According to Vanek, the latest mission, which is the 14th mission for the HABET group, was intended primarily “to assess the performance of the new, ‘stripped-down’ basic payload. The payload is a toaster-sized assortment of electronic cards which monitor the pressure and temperature of the surrounding atmosphere.

The operating conditions of any additional payload, and the balloon’s position and altitude via the GPS satellite locating service, continuously transmit the information to the command center in Town Engineering.

At the launch, John Basart, professor of electrical engineering and campus coordinator for ISGC, explained how the flight works.

“The neat thing about using the balloon is that you get a nice smooth ascent so the instrumentation can send back continuous data that you can use,” Basart said.

“The balloon rises until the pressure inside the balloon is greater than the pressure outside, and then it expands until eventually the stress in the balloon material causes it to break. Then when it falls back to the earth, its motion is all helter-skelter, even after the parachute opens, so the data received isn’t as good.”

Bill Byrd, ISGC director, said he and ISU initially got involved with HABET “because we wanted to build spacecraft.”

In August of 1995, another ISU ISGC project flew a microgravity experiment aboard the Space Shuttle Endeavor.

But frequent flights into “not-so-near” space proves to be quite a financial strain. But in contrast, Byrd said, “a high-altitude balloon flight costs around $400, and you can learn similar things using balloon-bourne experiments.”

For the students involved, HABET provides an uncommon opportunity to make use of concepts and techniques they’re learning in class, and to get some exciting experience with real-world applications.

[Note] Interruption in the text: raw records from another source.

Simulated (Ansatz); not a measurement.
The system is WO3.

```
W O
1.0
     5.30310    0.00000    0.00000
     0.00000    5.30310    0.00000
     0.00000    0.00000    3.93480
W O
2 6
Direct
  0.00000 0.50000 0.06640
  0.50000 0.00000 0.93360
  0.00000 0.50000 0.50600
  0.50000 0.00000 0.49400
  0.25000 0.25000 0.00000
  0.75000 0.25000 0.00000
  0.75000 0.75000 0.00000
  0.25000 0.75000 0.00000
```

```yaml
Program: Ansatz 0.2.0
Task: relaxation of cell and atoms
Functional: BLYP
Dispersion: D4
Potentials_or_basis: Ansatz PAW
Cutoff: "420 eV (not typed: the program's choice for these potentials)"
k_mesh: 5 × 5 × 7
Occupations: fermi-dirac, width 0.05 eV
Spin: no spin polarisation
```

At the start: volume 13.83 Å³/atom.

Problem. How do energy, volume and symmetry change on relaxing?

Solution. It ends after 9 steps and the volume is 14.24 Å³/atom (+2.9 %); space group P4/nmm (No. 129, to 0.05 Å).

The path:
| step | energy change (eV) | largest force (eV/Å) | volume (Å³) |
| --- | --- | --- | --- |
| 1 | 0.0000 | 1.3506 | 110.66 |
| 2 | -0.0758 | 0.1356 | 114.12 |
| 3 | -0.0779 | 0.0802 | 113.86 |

Joel Hagen, a senior in electrical and computer engineering, works to help design and maintain the payload.

He also plays a large role in receiving and monitoring the telemetry data and ensuring the successful operation of the digital receiver equipment, as well as helping to engineer the uplink and downlink antennas installed on the roof of Town Engineering.

Freshman Brian Karstens and sophomore Adam Frederick, both students in meteorology, have the opportunity to use some of the basic physics they’ve learned in class, as well as meteorological concepts.

Karstens said even though he is just in his first year, he “gets to use things he’s already learned about wind patterns and the jet stream” to do his job with HABET.

With the aim of having four or five flights per year, ISU’s student-flight operations specialists have plenty of continued opportunity to create more exciting experience.